The company has invested ₹1,600 crore in building the amusement park. To recover such huge costs, the burden has to be passed on to customers through higher ticket prices. While the size and quality of the experience might be different, Imagica charges close to ₹2,000 per visitor, compared with Wonderla, which charges one-third of Imagica’s ticket price. Even the Mumbai-based EsselWorld, which was established in 1989, currently charges ₹1,190 per adult and ₹890 per child and gets close to 20 lakh footfalls annually. If you have borrowed funds, it gets even more difficult to keep ticket prices low due to the interest cost.
Room for more
Amusement parks still have leeway in terms of unlocking growth through increase in
footfalls, non-ticket revenue and adding more rides
In the case of Imagica, which incurred annual interest costs of ₹114 crore in FY15, interest cost per visitor works out to ₹1,077, which is on top of the operating cost. As a result, the company’s losses have doubled to ₹107 crore in FY15. While it is not comparable with Wonderla given that Imagica is a new park, if you do not have debt on your books, there will correspondingly be less pressure on the ticket price. Wonderla has not relied on debt and using cash flows from its already operational parks has allowed it to remain competitive in the market. Its own manufacturing facility for the rides and other related machinery is also a key advantage to its business.

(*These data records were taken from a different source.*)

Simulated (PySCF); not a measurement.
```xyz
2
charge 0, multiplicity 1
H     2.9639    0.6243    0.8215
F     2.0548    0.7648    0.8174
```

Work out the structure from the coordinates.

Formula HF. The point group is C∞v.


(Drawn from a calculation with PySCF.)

“The land cost of the total project is not more than 17-20%. The larger cost, instead, is from the rides, which account for 35-40% of the total project cost,” says Arun. Close to 40% of its requirements for the rides are fulfilled by in-house facilities, while the remaining 30% comes from imports and another 30% from local markets. Besides pricing, the company saves on import duties and transport costs, and so the rides are 30-40% cheaper than imported rides. A back-of-the-envelope calculation suggests that on a ₹300 crore project, a company can save close to ₹21 crore, or 7% of the total cost, this way.
“It not only helps the company save on import costs, but also lowers its maintenance charges. When the company grows and has more parks, the impact of this will be more pronounced,” says Khattar. While these are some of the advantages that have worked in favour of the company so far, the biggest questions are: how will the company drive growth at its existing parks, which have matured, and how does it plan to bring incremental growth?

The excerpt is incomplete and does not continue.